Editor's note: Ed Henry has covered the White House for CNN since March 2006. In "Henry in the House," he offers an insider's view of the Obama White House.
Mumbai, India (CNN) -- It wasn't quite a presidential endorsement, but it was warm enough that outgoing Speaker Nancy Pelosi, D-California, will take it.
White House aides signaled late Friday that President Obama expects Pelosi will win her bid for House minority leader and he's looking forward to working with her if she does win, even though the prospect of Pelosi staying front and center will cause heartburn among conservative Democrats and wild cheering by Republicans.
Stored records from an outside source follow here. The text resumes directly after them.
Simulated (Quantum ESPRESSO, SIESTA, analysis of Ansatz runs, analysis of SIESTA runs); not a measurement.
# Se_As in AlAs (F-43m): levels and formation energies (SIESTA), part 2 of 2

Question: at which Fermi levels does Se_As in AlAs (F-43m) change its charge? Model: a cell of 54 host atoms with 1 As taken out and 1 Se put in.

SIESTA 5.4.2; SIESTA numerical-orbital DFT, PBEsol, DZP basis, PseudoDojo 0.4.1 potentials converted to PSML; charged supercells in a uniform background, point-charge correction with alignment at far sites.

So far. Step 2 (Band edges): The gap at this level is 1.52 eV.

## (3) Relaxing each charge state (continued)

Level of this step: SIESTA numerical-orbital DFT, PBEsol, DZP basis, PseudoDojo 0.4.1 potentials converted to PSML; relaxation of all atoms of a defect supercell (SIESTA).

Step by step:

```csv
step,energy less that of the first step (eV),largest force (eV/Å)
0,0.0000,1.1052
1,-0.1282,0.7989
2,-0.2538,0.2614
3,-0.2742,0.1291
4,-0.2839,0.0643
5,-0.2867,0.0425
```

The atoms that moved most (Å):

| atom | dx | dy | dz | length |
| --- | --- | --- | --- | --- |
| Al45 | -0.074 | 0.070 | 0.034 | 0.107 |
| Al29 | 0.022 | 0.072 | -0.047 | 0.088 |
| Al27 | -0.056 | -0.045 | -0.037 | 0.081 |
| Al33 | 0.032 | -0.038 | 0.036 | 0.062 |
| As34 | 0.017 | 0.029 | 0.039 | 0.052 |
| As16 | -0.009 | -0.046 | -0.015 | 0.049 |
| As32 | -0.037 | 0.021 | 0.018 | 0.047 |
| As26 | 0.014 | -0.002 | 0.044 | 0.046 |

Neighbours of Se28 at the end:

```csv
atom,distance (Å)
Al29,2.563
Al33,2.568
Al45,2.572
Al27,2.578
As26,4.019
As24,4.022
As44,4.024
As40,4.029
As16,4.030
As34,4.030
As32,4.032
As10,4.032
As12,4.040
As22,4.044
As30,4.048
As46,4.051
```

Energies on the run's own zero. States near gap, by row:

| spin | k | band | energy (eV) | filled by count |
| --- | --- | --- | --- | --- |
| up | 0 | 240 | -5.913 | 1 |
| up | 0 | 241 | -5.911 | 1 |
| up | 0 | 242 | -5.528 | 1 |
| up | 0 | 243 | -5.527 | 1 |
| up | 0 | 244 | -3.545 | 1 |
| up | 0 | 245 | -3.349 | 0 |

In a sign of just how tricky this subject is for the president right now, White House aides were in radio silence mode in the immediate aftermath of Pelosi's announcement that after losing the House majority she has decided to stay in Congress and run for minority leader instead of bolting the chamber altogether.
Finally, White House Press Secretary Robert Gibbs broke the public silence aboard Air Force One on the way to India for the start of the president's 10-day trip to Asia.
"The White House does not comment or get involved in leadership elections," Gibbs told reporters. "But as the president has said before, he appreciates the work of the speaker and the entire House Democratic leadership team, who have been great partners in moving the country forward. He looks forward to working with them in the years to come."
To be clear, Gibbs is saying the president is not going to "get involved" in the leadership race, which is the obvious course he would take since lawmakers are serious about any White House staying out of their internal business. The last thing Obama wants to do is to start dictating to House Democrats whom they should support and look like he's strong-arming them so quickly after a tough election for the party.
But the White House can also send unofficial signals, and in private conversations with Democrats close to the White House, I have gotten the sense that is what the administration is doing by saying warm things about her and not trying to block her effort. These Democrats say that despite the anti-Pelosi feeling out there, the president is very appreciative of the heavy lifting she did for him on health care reform, the stimulus and Wall Street reform.
Administration officials, meanwhile, also note that Pelosi is basing her campaign for minority leader on the premise that she will aggressively take on the Republicans and prevent them from dismantling the health care law and other key Obama priorities. It goes without saying that this is looked upon very favorably inside the White House, and they would rather have a fighter in the job than an untested new leader who may or may not go to the mat for Obama's priorities.
That is why Gibbs said the president "looks forward to working with them in the years to come." While that is obviously vague, it implies he expects Pelosi and other members of the current leadership to stick around. Saying the president "appreciates the work of the speaker" and the others for being "great partners" is the opposite of throwing Pelosi under the bus.
The back story is that there are people inside the White House who realize that on paper it makes sense for House Democrats to put forward a new face of some kind to show they're turning the page on the disastrous midterm election. Pelosi has become a lightning rod, and many Democrats went down on Tuesday night because of ads linking them to the deeply unpopular speaker.
But the political reality, which senior Democrats close to the White House admit privately, is the House Democratic Caucus doesn't exactly have that many "new faces" ready to step up and grab the bull by the horns. If Pelosi had not run for minority leader, next in line was probably Rep. Steny Hoyer, D-Maryland, a veteran lawmaker who has been in the leadership for several years.
The other political reality is that while conservative Democrats like Rep. Heath Shuler of North Carolina would love to see one of their own rise up to run the caucus, the fact is that many of the so-called Blue Dog Democrats were wiped out earlier this week, so a candidate for leadership from that segment of the party is going to have a hard time lining up the number of votes needed to beat Pelosi.
The last thing Obama would do right now, top Democrats say privately, is back someone who is unlikely to win and cause a massive intraparty fight -- only to wind up working with Pelosi again anyway.
While all that makes sense for the White House politically, there is still risk in not pushing Pelosi out and allowing it to appear that the party has not really changed, especially coming a few days after the president had a news conference where he suggested he would not be changing course in any major way. The result of all this is that conservative Democrats are not going to be happy and a couple of them might even switch parties.
Meanwhile, Republicans are elated about Pelosi potentially staying in power. The Republican National Committee, which had a "FIRE PELOSI!" sign over its headquarters in Washington for months, has had a makeover.
The new sign says simply, "HIRE PELOSI!"